It was time to brew this year's Christmas
beer.
This is no small matter for brewers. Winter
Warmer, Holiday Reserve, Santa Claus Beer - whatever
it's called, a brewer's Christmas beer is the most special
of the year. It goes back to medieval monks, who traditionally
saved their best ingredients for a brew to honor the
birth of Christ.
Or, at least, that's the story.
For O'Reilly, the lone brewer at Phoenixville's
Sly Fox Brewhouse & Eatery, it's a chance to play
to the crowd.
"Everybody at a brewpub expects a
Christmas beer," O'Reilly said while running a
paddle through a thick mash of steaming grain. "It's
like egg nog or hot cider - you want a taste of something
special, that you only drink once a year."
The pressure is on,
then.
O'Reilly showed no stress, however. Dressed
in a T-shirt and tattered jeans - the usual, comfortable
garb for a 30-something brewer - he seemed at ease in
the confined space of his brewhouse. Up and down a steel
ladder, he busily adjusted valves and checked gauges.
"I've been doing this for nine years,"
he shrugged, paddling the porridgelike mash.

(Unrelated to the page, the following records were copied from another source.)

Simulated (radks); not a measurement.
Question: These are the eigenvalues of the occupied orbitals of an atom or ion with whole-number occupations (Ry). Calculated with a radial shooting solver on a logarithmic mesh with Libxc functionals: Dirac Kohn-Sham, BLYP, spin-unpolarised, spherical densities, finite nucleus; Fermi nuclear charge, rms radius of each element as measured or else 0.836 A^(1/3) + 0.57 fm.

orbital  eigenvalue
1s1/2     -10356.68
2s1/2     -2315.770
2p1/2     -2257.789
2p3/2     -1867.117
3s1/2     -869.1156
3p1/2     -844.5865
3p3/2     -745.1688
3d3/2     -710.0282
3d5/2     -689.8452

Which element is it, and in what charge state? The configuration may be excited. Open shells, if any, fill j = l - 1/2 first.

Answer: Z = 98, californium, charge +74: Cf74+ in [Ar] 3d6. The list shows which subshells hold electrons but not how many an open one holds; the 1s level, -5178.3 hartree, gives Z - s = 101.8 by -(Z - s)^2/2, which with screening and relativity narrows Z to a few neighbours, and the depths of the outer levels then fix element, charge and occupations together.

A native of New England, he got his start
by apprenticing in a couple of small New Hampshire breweries
before taking a job with the John Harvard chain in Cleveland.
He hit the local scene in '99 at New Road, the former
Collegeville brewpub, where he quickly gained notice
with a gold medal winner (a German-style Pilsener) at
the Great American Beer Festival.
After New Road's brewery went dry, O'Reilly
spent a few months at Victory in Downingtown before
landing the Sly Fox gig last March.
He quickly showed that his GABF medal
was no fluke. Last month, America's most important beer-judging
event handed O'Reilly a bronze for his French Creek
Helles, a light lager.
Beer freaks noticed. You see a Sly Fox
tap handle, you know you're going to get an expertly
crafted brew with balanced flavor. Helles, for instance,
greets you like a routine thirst-quencher - the sort
of thing you've been drinking since you turned 18. But
it finishes with a remarkably rounded malt body that
raises the stakes well above lawnmower standards.
It is pure and simple.
And that's not an easy feat where the
limited space and rudimentary equipment of a tiny brewpub
conspire against a brewer. Each batch at Sly Fox produces
only about 25 kegs - enough for a decent-sized frat
party.
I wondered how O'Reilly would tackle the
challenge of a head-banger like Christmas beer.
When I visited, midway through the batch,
a comfortable haze of steam lifted out of the mash tun.
The sweet aroma wafted into my face and fogged my glasses.
"In New England, Christmas beers
are usually big, hoppy IPAs [India Pale Ale],"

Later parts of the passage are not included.